A somewhat tumultuous year in American history, 1896 saw two presidential candidates fight over the gold standard and other economic issues. Resulting anxiety wiped over 30% from the index created by Charles Dow and Edward Jones just months earlier. Since then the Dow Jones Industrial Average has spent 120 years monitoring the market’s ups and downs. S&P Dow Jones Indices celebrated the anniversary on May 26.

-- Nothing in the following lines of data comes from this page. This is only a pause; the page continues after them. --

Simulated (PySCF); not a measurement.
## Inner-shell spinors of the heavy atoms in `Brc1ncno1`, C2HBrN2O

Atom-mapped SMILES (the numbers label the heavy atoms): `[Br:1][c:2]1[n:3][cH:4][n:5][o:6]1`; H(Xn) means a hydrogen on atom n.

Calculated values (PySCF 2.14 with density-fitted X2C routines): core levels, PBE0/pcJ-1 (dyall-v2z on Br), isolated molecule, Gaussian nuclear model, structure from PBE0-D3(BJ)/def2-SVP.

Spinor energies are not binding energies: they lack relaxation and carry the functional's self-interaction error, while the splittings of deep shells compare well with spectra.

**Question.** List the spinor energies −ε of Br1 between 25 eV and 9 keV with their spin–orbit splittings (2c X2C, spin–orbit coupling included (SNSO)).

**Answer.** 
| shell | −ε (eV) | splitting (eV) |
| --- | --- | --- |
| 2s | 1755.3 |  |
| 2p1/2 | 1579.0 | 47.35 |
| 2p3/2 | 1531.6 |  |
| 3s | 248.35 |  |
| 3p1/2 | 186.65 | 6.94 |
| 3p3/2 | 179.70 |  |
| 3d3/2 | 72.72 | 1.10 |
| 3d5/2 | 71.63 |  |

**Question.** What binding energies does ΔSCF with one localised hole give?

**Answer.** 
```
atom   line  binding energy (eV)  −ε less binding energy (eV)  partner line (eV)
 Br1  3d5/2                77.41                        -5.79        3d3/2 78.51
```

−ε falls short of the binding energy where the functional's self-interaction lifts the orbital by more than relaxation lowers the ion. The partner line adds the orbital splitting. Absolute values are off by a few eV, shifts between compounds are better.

Charles and Edward began with the 11-stock Dow Jones Railroad Average, since evolved into the Dow Jones Transportation Average. The index complemented their Customer’s Afternoon Letter, the precursor to The Wall Street Journal. The DJIA began with 12 stocks, grew to 20 in 1916 and reached the present level of 30 in 1928. Nasdaq stocks joined the list in 1999, towards the end of the index’s best decade. Not exactly open to junior explorers, listings are limited to large- and mega-cap companies, averaging $86.08 billion on March 31 compared with $37.37 billion for the S&P 500.

Of the original dozen companies, General Electric is the only survivor under the same name, although its place on the index hasn’t been continuous. GE was dropped twice prior to 1907.

Although the index took 76 years to close on 1,000 points, it took less than a year to bolt from 9,000 to 10,000 in 1999. That same year the DJIA took just 24 days for another 1,000-point jump to 11,000. The speed of each 1,000-point climb continues to accelerate.

A bi-polar year, 2008 recorded five of the benchmark’s 10 best days and four of its worst by points. By percentage, the early Depression years of 1929 to 1933 held seven of the 10 best days and five of the worst.

Long gone are the days of Arthur “Pop” Harris who “would pull ticker tape from the machine, bloodying his hands while furiously calculating the gauge on which the markets hung,” according to an S&P commentary. “By contrast, S&P Dow Jones Indices—the owner and publisher of the DJIA—now calculates over one million indices using an advanced calculation platform with operation centres around the globe.”

Commemorating the anniversary while symbolizing market swings, green and red lights blazed on the Empire State Building the night of May 25. Honchos from S&P and some DJIA companies will ring the May 26 NYSE closing bell.